Obama said it is "very important to me" that his court choice take women's rights into account in interpreting the Constitution, his most expansive comments yet about how a woman's right to choose will factor into his decision.
He plans to choose someone to succeed Justice John Paul Stevens within "the next couple weeks," he told CNBC.
Obama accelerated his political outreach and his conversations with candidates, positioning himself for one of the most consequential decisions of his presidency. He invited Senate leaders — Republicans as well as Democrats — to discuss the issue at the White House and commented briefly to reporters before their private meeting.
His rejection of the idea of "litmus tests" was standard presidential language, keeping him from being boxed in and protecting his eventual nominee from charges of bringing preconceived decisions to the bench.
Obama's pick is not expected to change the ideological balance on the court, though Stevens, the leader of the court's liberals, has played a major role in the court's upholding of abortion rights. Stevens, who turned 90 on Tuesday, is retiring this summer.
Whoever Obama picks has the potential to affect the lives and rights of Americans for a generation or more.
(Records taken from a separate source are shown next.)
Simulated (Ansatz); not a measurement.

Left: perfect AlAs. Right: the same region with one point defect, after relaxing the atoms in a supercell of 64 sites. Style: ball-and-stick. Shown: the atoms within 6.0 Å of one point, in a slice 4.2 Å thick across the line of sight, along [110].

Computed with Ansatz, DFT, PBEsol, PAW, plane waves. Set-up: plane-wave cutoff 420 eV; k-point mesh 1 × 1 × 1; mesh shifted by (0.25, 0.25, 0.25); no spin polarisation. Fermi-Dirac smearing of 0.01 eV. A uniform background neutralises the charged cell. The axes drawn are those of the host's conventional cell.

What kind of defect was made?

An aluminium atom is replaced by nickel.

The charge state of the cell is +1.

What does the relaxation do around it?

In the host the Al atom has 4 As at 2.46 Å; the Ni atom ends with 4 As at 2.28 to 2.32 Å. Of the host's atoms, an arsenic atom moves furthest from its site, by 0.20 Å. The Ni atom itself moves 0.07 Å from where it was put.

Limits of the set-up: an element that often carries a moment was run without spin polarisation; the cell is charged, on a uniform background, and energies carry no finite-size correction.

The president is considering about 10 people, including a newly confirmed name, federal appeals court Judge Ann Williams of Chicago.
Among the others are appeals court judges Diane Wood, Merrick Garland and Sidney Thomas, former Georgia Chief Justice Leah Ward Sears, Solicitor General Elena Kagan, Michigan Gov. Jennifer Granholm, Homeland Security Secretary Janet Napolitano and Harvard Law School Dean Martha Minow.
When asked if he could nominate someone who did not support a woman's right to choose, Obama said: "I am somebody who believes that women should have the ability to make often very difficult decisions about their own bodies and issues of reproduction."
He said he would not judge candidates on a single-issue abortion test.
"But I will say that I want somebody who is going to be interpreting our Constitution in a way that takes into account individual rights, and that includes women's rights," Obama said. "And that's going to be something that's very important to me, because I think part of what our core constitutional values promote is the notion that individuals are protected in their privacy and their bodily integrity. And women are not exempt from that."
Such a detailed answer raised the question of whether Obama had, in fact, spelled out a fundamental test over abortion. The White House rejected that.
"I think a litmus test is when you say, will you ask a direct question about — do you believe this? Do you believe that?" White House press secretary Robert Gibbs said. "I think the president will ask any nominee discuss how they view the Constitution and the legal principles enshrined in it."